This is not, however, the purpose of this post, but serves only as a convenient segue into a discussion, which is one of my wife's prime criteria for judging a book, namely the voice of an author. For those unfamiliar with the concept, by voice I refer to the way an author puts his words on the page. I tend to have a fairly dry, academic voice, even in my fictional writing (which is why I tend to write what I call fictional non-fiction--a lot of discussion on the politics and religion of Henryon [the name of my fantasy world], but very little actual plot). This is appropriate because I am a dry, academic person. A strong voice can help drive a book forward, elevating it from a mere plot-based book to something more. After all, plot is the easiest part of writing. Look at Shakespeare, for example. His plots are, in general, nothing much, as others have observed before me. It is what he does with them that is the real joy, changing them from fun stories full of sex and violence to part of our English cultural heritage. It is not for nothing we fight to defend "The Language of Shakespeare."
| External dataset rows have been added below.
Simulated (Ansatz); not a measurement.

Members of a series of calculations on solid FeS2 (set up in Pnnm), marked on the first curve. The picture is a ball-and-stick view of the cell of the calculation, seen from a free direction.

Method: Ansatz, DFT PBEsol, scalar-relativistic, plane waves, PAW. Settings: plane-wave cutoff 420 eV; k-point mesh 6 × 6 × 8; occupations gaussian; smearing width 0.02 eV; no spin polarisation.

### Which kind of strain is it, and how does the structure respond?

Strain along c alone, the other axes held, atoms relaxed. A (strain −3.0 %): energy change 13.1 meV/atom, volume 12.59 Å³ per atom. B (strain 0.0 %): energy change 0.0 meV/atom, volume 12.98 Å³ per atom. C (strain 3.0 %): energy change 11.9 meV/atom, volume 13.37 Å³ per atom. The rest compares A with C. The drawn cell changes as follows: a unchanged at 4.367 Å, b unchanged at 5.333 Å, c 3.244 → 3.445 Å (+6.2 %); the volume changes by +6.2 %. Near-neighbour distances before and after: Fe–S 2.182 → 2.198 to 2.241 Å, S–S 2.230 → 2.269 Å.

Indeed, for my wife, if an author can vary how his characters speak, that author has already put hooks into her. One of the things she loves about her new favourite author, Brandon Sanderson, is in his voice. She did not like Weiss and Hickman's Rose of the Prophet for much the same reason. Sometimes this may be found in a good first line: "In a hole in the ground there lived a hobbit" or "All children grow up, except one" to name a couple of my favourites. These are good because they set the tone for the entire rest of the book. Actually, The Hobbit is a good example of an author's ability to change his voice (you didn't think that I could write a post on any topic without a reference to Tolkien did you? "The disciple does not stand except in the shadow of the Master"), when taken in connection with The Lord of the Rings and The Silmarillion. Here you have three books, written by the same author and set in the same fantastic world. Yet they are very different in tone and voice. Of the three, I far prefer The Lord of the Rings, because I believe it represents the best middle ground between The Hobbit's conversational style, and the mythic sweep of The Silmarillion (not that I have anything wrong with epic or myth, but I read novels for different reasons than I read myths). Other differ, but that illustrates my point about voice.

Whether or not Miss Bronte was using her writing skills in order to present us a picture of "a shy, naive, inflexibly upright, intelligent little woman of the mouse-likegovernessy type" or, as I tend to think, was projecting a little bit of her psyche into the text is unimportant. Part of the enjoyment of the book is seeing the world through another's eyes and getting another perspective on the universe.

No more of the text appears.